PHILADELPHIA (AP) – Two weeks before nine miners went through a three-day ordeal trapped in a flooded Pennsylvania mine, nine miners were carried out of a mine in China after eight days underground. While the rescue of the miners at Quecreek inspired the nation, the survival of the Chinese miners was even more of a rarity. China produces somewhat more coal than the United States, but with many times the fatalities.

Another mining danger spot internationally, Ukraine, produces much less coal but still has been rocked by repeated mine disasters, including one that killed 20 miners just three days after the Quecreek rescue.

Those countries are just now attempting to institute safety advances U.S. mines began tackling more than three decades ago, including strict ventilation, roof-support and miner-training requirements, a Penn State mine safety expert said.

“Health and safety regulations passed at the federal level in 1969 really revolutionized several aspects of underground coal mining in the United States,” said Raja Romney, a professor emeritus of mining engineering.

The Quecreek accident was blamed on a mapping problem that led the crew to breach an adjacent, water-filled abandoned mine they thought was 300 feet away. Problems behind the rash of mining disasters in China and Ukraine are more basic.

China is the world’s largest coal producer, churning out nearly 1.5 billion tons a year for its own power plants and industries and for export to Japan, which closed its last coal mine in January.

But China’s mines often lack such basic equipment as ventilation gear and explosions are frequent.

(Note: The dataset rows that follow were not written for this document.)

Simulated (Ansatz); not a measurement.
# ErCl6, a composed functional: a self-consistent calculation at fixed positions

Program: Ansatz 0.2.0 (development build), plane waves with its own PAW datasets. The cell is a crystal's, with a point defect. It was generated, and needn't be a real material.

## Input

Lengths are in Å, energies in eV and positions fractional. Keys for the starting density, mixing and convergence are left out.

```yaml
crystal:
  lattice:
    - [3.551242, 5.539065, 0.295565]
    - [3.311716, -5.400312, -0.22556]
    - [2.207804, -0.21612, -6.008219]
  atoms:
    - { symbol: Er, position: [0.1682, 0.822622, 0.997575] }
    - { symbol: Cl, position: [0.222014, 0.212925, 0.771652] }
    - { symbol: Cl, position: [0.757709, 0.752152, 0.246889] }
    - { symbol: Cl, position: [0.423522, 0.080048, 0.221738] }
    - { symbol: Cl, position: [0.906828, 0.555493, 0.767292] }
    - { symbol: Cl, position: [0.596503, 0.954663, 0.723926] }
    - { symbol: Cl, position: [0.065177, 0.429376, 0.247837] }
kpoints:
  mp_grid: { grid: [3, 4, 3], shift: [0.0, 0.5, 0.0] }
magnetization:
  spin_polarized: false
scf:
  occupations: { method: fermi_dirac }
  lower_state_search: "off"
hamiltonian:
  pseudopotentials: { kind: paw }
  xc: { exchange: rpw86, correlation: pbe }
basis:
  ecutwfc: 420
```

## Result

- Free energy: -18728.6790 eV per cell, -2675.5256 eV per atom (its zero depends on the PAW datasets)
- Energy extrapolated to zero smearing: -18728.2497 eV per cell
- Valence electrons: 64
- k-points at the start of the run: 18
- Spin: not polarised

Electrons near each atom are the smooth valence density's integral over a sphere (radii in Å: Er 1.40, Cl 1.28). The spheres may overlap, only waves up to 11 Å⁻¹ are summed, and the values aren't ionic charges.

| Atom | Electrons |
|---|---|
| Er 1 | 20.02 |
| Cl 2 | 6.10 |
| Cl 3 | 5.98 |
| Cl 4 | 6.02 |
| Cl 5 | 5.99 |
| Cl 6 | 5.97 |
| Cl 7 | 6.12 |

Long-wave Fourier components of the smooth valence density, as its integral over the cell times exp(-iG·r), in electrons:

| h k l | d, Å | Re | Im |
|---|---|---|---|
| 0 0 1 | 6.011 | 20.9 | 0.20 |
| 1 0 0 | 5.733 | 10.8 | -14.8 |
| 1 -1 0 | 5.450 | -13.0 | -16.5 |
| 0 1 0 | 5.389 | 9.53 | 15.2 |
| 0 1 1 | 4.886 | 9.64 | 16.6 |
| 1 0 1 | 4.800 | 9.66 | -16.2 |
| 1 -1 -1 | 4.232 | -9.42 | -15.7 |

According to China’s state Coal Mine Safety Supervision Bureau, more than 3,500 miners have been killed in gas explosions, floods and other mining accidents this year, and 5,798 miners died last year, a death rate per million tons mined more than 100 times that in the United States and 20 times the worldwide rate.

The official Xinhua News Agency reports rapid-fire mine accidents: a July 15 gas explosion that killed five in a state-owned mine in northern China, a July 19 explosion that killed eight in Yunnan province, a July 24 explosion that killed 18 in Guizhou.

And many deaths may go unreported. State media and Chinese government officials reported the recovery of 18 bodies in May from a mine whose owner hid the body of one dead miner, destroyed employee records, and used paint to conceal burn marks at the mine entrance.

In contrast, the United States, second in world production at 1.1 billion tons, had 43 fatalities last year, and 17 though July 11 this year, the U.S. Mine Safety and Health Administration reported. One miner died each year in Pennsylvania.

Ukraine’s mines produce about a tenth as much coal – 109 million tons – but have one of the highest accident rates, blamed on poor maintenance and neglected safety since subsidies ended with the collapse of the Soviet Union in 1991.

An explosion July 31 killed 20 miners at a methane-plagued mine in the eastern Ukraine where accidents in 1999 and 2001 had killed 105 miners. A July 7 fire 2,198 feet underground in the Ukraina mine in the same region suffocated 35 miners.

Ukraine’s State Labor Safety Committee reported that 116 miners were killed the first six months of this year and more than 3,700 since 1991.

Romney, who has visited underground coal mines worldwide, said many Chinese and Ukrainian mines are at far greater depths than Quecreek’s 240 feet, and have thin, steeply sloping seams that produce more methane and multiply the engineering challenges involved in mining. China gets nearly 80 percent of its coal from underground mines, which tend to be more hazardous than surface mines, he added.

Of Pennsylvania’s 2000 total production of 78.3 million tons of coal, less than one-fourth came from underground mines, according to the latest breakdown available from the state Bureau of Deep Mine Safety.

Even underground mining in the United States tends to be done by more modern, less labor-intensive, methods, said Romney, who is on a nine-member commission Gov. Mark Schweiker named to examine mine safety and recommend changes to prevent a recurrence of the Quecreek accident.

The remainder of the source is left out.